The mix of peas and barley stops the animals pigging-out on the clover, and it can be fed accurately now that there’s a means of monitoring it.


Lean years have also seen the farm run tight on the wholecrop portion of the diet, but the Weighlog helps to keep a closer eye on food stocks.


“It definitely reduces the risk of us running out of one ingredient,” says Mr Jones.


“I know that our calves are getting through 15kg red clover and 5kg wholecrop each day – enough to hit our 1.2kg daily liveweight gains – and by weighing and feeding the exact ration we can save as much as 100kg every week.”


“That equates to a one bale a week saving, which could add up to a lot over the course of a winter,” he says.


Bales are weighed as they come off the field and again at feeding. This gives Mr Jones an indication of how dry matter levels have changed during storage and a good idea of the weight of the bales, which Mr Jones’ records show is just as important as the quantity.


He runs a John Deere 1365 trailed mower behind his Ford 7840 and knocked down the first 2.5ha field of first-cut red clover on 15 May. That yielded 28 bales at a cumulative weight of 19,800kg. Average bale weight was 707kg – a lot lighter than the 767kg bales taken from the 18-bale second-cut in the same field on 19 June.


“I can watch the field yields like a hawk,” says Mr Jones.

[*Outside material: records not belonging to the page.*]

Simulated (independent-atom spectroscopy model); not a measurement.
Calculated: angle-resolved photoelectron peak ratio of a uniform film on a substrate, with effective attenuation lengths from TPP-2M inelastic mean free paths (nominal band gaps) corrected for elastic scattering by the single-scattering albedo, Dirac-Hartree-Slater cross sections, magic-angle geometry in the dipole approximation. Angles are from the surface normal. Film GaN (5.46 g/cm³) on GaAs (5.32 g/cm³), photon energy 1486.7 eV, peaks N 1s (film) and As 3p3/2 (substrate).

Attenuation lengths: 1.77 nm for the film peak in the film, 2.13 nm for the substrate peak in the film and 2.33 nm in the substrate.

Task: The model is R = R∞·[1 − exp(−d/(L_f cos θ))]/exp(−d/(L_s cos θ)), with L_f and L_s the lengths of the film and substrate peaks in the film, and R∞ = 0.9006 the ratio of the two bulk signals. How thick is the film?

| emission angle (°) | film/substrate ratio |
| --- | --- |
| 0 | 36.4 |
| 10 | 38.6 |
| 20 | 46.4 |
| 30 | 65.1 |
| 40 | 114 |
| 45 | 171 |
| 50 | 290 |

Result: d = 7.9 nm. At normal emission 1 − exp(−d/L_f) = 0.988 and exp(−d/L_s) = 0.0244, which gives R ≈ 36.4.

“The real advantage of the Weighlog is the peace of mind I get knowing exactly what is coming in and out of the clamp.”


“The fact that I can also use it to monitor the amount of lime and muck going on the fields is a bonus, and it makes field records – an extra pressure in our organic system – much simpler,” he says.


“We’re now achieving better yields and better use of what we’re growing because we can select the best fields for the job. Lots of fine-tuning goes a long way and I am determined to prove that I can do it without a feeder wagon.”